Our friendship was carried on in both the United States and England, in person and by mail. Luckily some of Isaiah’s letters were dictated and then typed. Most of the others, the handwritten ones, are as indecipherable as his speech was hard to understand.

The Frankfurters met and befriended Isaiah when they spent a year’s sabbatical from the Harvard Law School at Oxford. When Marion learned that Isaiah would be coming to New York in 1940, she told him: ‘Shiah, when you come to the United States, you will have to speak more slowly or people will not understand you.’

‘Yes, I know, I know, I know,’ responded Isaiah, ‘but if I did, I should be quite a different person, quite a different person.’

That was absolutely true – his rapid speech was part of who Isaiah was. He will be increasingly hard to describe as time goes by because his magnificent personality was so unique. How could this man, an immigrant from Latvia, become a great English philosopher, thinker, a ground-breaking mind, an artist of prose surpassing those in his adopted country?

At the same time, he was modest to the point where he never published his work. It was left to his colleague, Henry Hardy, to publish volume after volume for him.

Isaiah’s friends stretched from scholars at Oxford to great musicians, poets, writers, artists, social figures, royalty, politicians, and several of us here who had quite simply known him for ever and with whom he joked, gossiped, and played games – games such as what people in the New Deal might have been in the Court of Louis XIV.

He once said, ‘I wish I could be idle and read nothing but newspapers: I adore gossip about others; when I am mentioned, I die.’

He was loyal to the extreme, but could be ironic or critical. Sometimes his general disapproval of someone changed over the years into either tolerance or enthusiasm. ‘Well,’ he once said of someone he had criticised in the past, ‘the one issue on which he’s absolutely reliable is Israel.’
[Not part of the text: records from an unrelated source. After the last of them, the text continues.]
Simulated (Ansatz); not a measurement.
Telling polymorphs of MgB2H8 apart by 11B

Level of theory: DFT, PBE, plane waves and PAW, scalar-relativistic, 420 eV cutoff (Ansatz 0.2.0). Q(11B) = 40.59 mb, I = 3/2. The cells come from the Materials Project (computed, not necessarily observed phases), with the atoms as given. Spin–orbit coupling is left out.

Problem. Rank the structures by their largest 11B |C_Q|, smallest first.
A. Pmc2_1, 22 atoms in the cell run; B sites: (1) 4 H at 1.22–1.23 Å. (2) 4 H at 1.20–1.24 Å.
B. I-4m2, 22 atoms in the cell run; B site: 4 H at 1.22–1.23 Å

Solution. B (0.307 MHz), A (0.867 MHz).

In a letter from Harvard, where he was teaching briefly some years later, Isaiah wrote: I don’t believe, I say sadly, that anything will ever replace 1941–5 as an enormous last oasis as far as I am concerned, after which youth is finally over and ordinary life begins.’

‘Those American friendships were wonderful,’ Isaiah later told me.  ‘We had a very good time. I never felt so free in my life. I felt absolutely in my element ... I wasn’t an imported foreigner somehow. I was one of the boys and that worked very well.’

Isaiah’s world of friends broadened to include, in Washington, besides Arthur Schlesinger, Chip and Avis Bohlen, Margaret and John Walker (director of the National Gallery), Joe Alsop’s brother, Stew, and his wife Tish, and others.

We all thought of Isaiah – a single man and our particular friend – as our possession. So we were initially put out when he told us Aline had come into his life and he was bringing her over to meet us.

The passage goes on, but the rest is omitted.